What is Materialize?
Materialize is a streaming SQL materialized view engine.
If that jargon-filled sentence doesn’t answer all of your questions, we’ll cover some important conceptual topics related to Materialize:
- What it helps teams accomplish
- What it actually is
- How it works
Materialize’s design objective
Materialize lets teams very quickly get answers to questions they routinely ask.
It’s useful to think of these questions as the kind of queries you might use to power business intelligence dashboards. You might have a ton of data that comes in all day, and each team in your org wants to answer some questions using that data.
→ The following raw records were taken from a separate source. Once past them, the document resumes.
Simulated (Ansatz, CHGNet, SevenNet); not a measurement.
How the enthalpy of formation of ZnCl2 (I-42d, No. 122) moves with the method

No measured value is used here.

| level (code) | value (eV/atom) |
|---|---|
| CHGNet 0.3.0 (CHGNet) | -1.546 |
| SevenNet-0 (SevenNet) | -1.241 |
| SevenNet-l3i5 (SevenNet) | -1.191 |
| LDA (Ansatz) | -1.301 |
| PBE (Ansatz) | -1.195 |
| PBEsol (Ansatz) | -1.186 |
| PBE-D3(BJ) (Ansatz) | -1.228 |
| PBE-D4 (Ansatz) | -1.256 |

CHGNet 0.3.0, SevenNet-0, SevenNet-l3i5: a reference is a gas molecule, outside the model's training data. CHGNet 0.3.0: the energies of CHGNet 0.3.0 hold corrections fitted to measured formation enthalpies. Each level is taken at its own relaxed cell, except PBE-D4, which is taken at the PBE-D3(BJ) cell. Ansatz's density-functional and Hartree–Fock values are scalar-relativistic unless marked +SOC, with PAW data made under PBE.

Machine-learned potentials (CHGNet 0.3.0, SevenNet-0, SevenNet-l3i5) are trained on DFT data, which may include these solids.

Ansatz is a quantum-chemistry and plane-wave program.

Traditionally, to get answers, some batch processing system performs a query over all of the data every night. This approach makes intuitive sense: the working set is often larger than any machine’s memory and you need to process all of it. These kind of computations are therefore relatively expensive, so it’s not feasible to execute them on the fly. Instead, you want to compute the answer once and then cache it until you derive a new answer.
This once-a-day update cycle works, but it’s inopportune to continually recompute an answer that you once knew. It’s also slow and doesn’t allow teams to nimbly make decisions.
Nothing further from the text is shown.